This hardcover brick contains hundreds of rare and rarer menus, which tell a story of American’s eating habits from the high to low and all the spots in between. It is a chronicle of how almost entirely anonymous design branded a named commodity, and how that design both befitted and was independent of the theme at hand – eating. Some of the examples are stunningly rendered, others are stereotypically conventional. Some are modern, others are not just old fashioned, but no fashioned. Taken together, however, they are a vivid portrait of how America branded its eateries.

I was invited to write the introduction. It was a delicious experience. Below is my lead-in. But don’t be fooled, Heimann’s book is not some dry history. It lives in the way the menus continue to be relevant to today.

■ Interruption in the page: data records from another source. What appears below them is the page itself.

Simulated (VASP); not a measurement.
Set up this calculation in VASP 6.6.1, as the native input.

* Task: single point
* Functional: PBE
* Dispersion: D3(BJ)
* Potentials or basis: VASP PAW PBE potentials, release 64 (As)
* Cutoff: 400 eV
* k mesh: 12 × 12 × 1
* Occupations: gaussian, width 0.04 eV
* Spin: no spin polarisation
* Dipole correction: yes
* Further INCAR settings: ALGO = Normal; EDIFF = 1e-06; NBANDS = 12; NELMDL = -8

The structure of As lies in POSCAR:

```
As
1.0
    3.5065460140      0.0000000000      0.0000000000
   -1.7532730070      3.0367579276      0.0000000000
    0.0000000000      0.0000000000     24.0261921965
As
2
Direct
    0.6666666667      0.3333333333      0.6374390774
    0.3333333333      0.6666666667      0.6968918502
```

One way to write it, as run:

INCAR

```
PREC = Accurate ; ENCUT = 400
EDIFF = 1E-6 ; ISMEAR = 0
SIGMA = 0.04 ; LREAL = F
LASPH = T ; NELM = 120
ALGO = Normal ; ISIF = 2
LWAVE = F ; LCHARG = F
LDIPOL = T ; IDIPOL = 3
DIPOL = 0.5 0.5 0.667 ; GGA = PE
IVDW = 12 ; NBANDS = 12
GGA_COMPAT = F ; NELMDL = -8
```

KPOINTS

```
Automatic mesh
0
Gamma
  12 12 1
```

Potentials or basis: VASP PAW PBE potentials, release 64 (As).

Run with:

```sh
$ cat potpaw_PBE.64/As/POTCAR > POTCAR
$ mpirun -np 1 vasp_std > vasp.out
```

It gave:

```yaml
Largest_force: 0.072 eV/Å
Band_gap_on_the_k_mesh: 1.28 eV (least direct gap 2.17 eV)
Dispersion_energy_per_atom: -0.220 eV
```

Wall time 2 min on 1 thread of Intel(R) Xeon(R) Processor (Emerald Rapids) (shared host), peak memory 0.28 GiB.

If only some obscure yet eccentric figure from the past named, let’s call him, “Monsieur Menu” (or rather Georges Laffont Menu, to be exact), was discovered to have conceived the world’s first “modern” menu, then a viable orgin myth could be written that might go something like this:The only living son of poor French peasant family from Lot-et-Garonne, at 15 Menu migrated to Paris where he struggled for years laboring as a lowly plongeur (dishwasher) in the kitchens on the Left Bank. Yet all the while he taught himself the art of cooking the finest of ecclectic cuisines. At age 32 he miraculously became the chef for the court of Louis XIV and was a favorite of the courtiers, for whom each night he hand scribed the culinary offerings of the evening – voila, la menu!Alas, no such person ever existed, that we know of, and the creator of the first menu, whoever he or she may be, is forever lost to posterity. The cosmology of menus is decidedly anonymous – and consequently the quality of the narrative suffers from such anonymity. Quelle domage!